"FROM FOREST TO FURNITURE AT SHELBURNE FARMS" Exhibit

Shelburne Farms, is a membership-supported, nonprofit environmental education center and National Historic Landmark on the shores of Lake Champlain in Shelburne, Vermont. The Farms has a tradition of teaching all ages about the important connection between the natural resources of the land and our daily lives.

Children who visit Shelburne Farms for field trips, pre-school programs, summer camps and vacation day programs spend time in the Farms’ forests learning about the importance of forestry in their lives. In the summer of 2006 the Echo Lake Aquarium and Science Center in Burlington, Vermont invited Shelburne Farms to be part of their “Who Lives in Trees?” exhibit.
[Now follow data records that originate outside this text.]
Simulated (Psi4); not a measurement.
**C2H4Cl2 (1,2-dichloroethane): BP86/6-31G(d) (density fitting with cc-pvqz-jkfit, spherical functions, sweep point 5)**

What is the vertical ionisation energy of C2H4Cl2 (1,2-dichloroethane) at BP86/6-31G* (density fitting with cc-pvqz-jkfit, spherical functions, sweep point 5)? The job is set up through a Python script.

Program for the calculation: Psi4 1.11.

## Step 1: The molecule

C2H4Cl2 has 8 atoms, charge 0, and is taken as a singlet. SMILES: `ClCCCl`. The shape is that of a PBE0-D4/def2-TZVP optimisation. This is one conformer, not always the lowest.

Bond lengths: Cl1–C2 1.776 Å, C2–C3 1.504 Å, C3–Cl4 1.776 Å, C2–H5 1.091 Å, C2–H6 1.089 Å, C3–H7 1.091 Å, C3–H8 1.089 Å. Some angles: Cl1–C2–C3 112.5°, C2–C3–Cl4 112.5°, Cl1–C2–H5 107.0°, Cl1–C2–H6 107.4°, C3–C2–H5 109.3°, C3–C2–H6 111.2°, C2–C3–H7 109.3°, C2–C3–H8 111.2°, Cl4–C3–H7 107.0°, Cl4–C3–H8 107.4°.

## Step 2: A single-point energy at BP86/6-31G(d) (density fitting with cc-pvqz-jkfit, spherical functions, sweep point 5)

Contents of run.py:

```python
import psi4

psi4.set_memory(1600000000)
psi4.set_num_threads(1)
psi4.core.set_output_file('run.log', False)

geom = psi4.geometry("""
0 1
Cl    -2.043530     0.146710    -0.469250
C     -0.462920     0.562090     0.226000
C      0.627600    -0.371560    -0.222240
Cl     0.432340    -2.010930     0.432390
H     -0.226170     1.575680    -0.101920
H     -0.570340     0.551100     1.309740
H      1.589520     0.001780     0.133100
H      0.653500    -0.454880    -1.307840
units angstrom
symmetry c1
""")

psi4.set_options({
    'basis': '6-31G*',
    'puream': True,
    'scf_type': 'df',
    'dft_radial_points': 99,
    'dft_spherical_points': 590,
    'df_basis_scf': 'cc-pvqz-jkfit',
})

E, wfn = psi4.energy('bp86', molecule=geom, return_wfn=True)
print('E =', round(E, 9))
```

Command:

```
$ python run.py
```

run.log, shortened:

Shelburne Farms contracted with Sarah Montgomery Design and Ted Montgomery of Groundswell Architects to create a 6-sided tree to show the transformation of a forest tree into a piece of furniture. The vertical 6-sided tree trunk shows the bark, the rough sawn and finished wood of six species common to Vermont: Ash, Black Cherry, Butternut, Maple, Pine, and Red Oak. All the wood was harvested at Shelburne Farms. The bottom of the trunk flares out into activity benches for kids’ activities: taking the logging truck to the sawmill; assembling forest animal benches; sanding; sawing logs; solving tree identification puzzles. The tree has a sixteen-foot diameter canopy of fifty oversized leaves – scans of real leaves.

Sarah provided program development, graphic design, illustration, and project management services; Ted designed and built the tree in his workshop.

After the tree exhibit closed at the Echo Center in May 2007 the tree moved to its permanent location at the Farms, outside the Beeken Parsons cabinet shop in the Farm Barn at Shelburne Farms.